Inside 20th-century music

One of the most vivid musical memories of my childhood is of a concert I attended, when I was eleven years old, by the San Antonio Symphony. What stands out about it to me now is the performance of the Peter Mennin Symphony No. 4 that I heard that evening.

I was struck by it. So was everyone around me. Granted, most of them couldn't have said why or how the piece was different from, say, the Brahms on the program. Perhaps they were struck equally by the Brahms. All I am certain is that I had never heard anything like the Mennin Fourth before - and haven't in all the years since. It was written in 1949, but it spoke directly of an approach to composing that was new and stunning to me, in its utter straightforwardness. It was also, as I found out, largely unknown to the listening public and not represented in our concert programming since the late ' 50s and early '60s.
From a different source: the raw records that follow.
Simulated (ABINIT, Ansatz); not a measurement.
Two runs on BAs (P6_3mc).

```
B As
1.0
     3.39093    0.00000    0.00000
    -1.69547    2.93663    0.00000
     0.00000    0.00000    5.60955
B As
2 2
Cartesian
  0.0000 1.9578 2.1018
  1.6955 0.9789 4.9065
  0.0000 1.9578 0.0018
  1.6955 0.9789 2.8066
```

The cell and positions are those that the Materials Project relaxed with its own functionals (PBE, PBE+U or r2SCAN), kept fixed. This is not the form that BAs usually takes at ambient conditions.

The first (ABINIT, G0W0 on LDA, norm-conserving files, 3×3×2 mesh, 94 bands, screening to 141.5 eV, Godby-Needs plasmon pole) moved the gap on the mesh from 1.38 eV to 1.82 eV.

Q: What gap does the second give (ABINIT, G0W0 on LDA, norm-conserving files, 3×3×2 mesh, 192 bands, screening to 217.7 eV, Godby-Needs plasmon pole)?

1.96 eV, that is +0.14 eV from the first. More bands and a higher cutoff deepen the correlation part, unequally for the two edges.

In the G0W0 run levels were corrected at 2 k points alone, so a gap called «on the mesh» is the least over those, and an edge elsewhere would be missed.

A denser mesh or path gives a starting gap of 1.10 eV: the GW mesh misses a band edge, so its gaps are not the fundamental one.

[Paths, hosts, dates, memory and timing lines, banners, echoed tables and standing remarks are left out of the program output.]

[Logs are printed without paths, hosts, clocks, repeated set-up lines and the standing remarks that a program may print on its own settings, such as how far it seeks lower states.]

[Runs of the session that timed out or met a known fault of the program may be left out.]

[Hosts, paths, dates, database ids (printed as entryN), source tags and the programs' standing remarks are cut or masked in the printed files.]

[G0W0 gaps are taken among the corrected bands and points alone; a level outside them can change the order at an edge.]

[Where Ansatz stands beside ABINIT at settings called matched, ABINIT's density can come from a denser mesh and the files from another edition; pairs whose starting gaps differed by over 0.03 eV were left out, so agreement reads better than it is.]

I wrote last time about that approach and that era under the heading of ''The Golden Age of American Music.'' It was a time (1929-55, roughly) when America was flexing its creative musical muscles, when it looked with pride, as never before, on what native-born composers could produce, when the closest thing we've ever had to solidarity between composer and lay public was being enjoyed. It was a time when the pieces of Aaron Copland, Roy Harris, Walter Piston, Samuel Barber, William Schuman, Howard Hanson, Virgil Thomson, Paul Creston, Quincy Porter, Bernard Rogers, Gardner Read, Vincent Persichetti, David Diamond, Morton Gould, Leo Sowerby, and literally hundreds more were filling our concert halls with sounds that were uniquely and distinctly domestic in their inception, tone, and thrust.

I mention this again for the purpose of filling in a bit more of its history and character, and to explain a bit about what happened to overshadow its prominence in the overall musical scene.

First, as I've said, it was an exciting time in musical art, mainly for the reason that the composers were producing so many works which, whenever they are heard, are always successful. A work like Paul Creston's second symphony is such a sure-fire, completely satisfying piece, I don't know anyone who can manage to sit perfectly still during its riotously rhythmic finale. And who could resist the music from Aaron Copland's opera The Tender Land? My experience with the Peter Mennin Fourth stayed with me and broadened as I came to know the wonders of the ''Golden Age.'' I have seen this reexperienced time and again by other listeners, whenever our orchestra and radio programming permitted us a sliver from the enormous and delectable musical pie that America baked for itself during the depression, war and postwar years.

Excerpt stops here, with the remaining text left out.